Organization is not the essence of church. It is a tool we use to increase effectiveness in fulfilling our purpose. Nothing sacred about it. But if we are going to use it as a tool, let’s use it properly.
Organizations have to be built, altered, and maintained to be useful.
Many churches have a problem with organization dysfunction. That can be true of any institution or organization. Without diligent attention, initially invisible weaknesses become its downfall.
Here are 3 indicators of organization dysfunction.
1. The attic is full
Organizational “stuff” accumulates over time. Programs, practices, and activities are no longer vital but nobody wants to get rid of them. So we put them in the organizational attic to deal with at another time.
Eventually the clutter stifles creativity because who needs more stuff? What we need is a good housecleaning.
2. The tail is wagging the dog
Parochialism. A little used word that is defined by Dictionary.com as “excessive narrowness of interests or view”.
A more common word is silos. Applied to church, silos mean treating your particular area of ministry as if it is more important than other areas of ministry. Competing for attention and resources to advance your special interest.
What we really need is for all ministry leaders to work together toward a single mission and a shared vision.
3. Lack of clarity
This is a pet peeve of mine. Clarity about organizational purpose, values, priorities, and systems is one of the most powerful leadership tools available and yet seems to be a rare gem among churches.
For all the talk about things like mission, vision, and values, useful application of them seems frustratingly illusive.
Clarity on these core elements is the key to organizational health. Clarity is essential for alignment of organizational practices and cohesiveness among the leadership team.

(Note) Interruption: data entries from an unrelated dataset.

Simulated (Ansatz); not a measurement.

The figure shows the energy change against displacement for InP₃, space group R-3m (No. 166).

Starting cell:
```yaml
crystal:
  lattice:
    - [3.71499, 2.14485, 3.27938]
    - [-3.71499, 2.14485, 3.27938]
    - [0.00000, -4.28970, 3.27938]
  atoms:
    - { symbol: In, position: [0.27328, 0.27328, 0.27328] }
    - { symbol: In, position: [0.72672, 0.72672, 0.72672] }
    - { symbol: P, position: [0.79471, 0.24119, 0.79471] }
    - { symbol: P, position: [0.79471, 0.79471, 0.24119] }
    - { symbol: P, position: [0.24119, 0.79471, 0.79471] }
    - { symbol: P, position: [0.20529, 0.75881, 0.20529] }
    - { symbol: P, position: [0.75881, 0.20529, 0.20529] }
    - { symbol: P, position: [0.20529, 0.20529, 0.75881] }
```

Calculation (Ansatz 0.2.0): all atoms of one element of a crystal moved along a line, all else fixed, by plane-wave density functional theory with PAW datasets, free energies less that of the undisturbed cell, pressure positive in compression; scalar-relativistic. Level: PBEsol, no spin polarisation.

The way to achieve clarity is for ministry leaders to spend some time thinking about and coming to agreement on what these core elements look like for your church.
Tool sharpening time
If organizational structures and systems are a tool for accomplishing our mission, don’t you think it’s important to keep the tool functioning well?
Like everything else, organizations tend to deteriorate over time. If not properly maintained, their effectiveness gradually erodes.
Does your church have a problem with organizational clutter, ministry silos, or lack of clarity about purpose and priorities?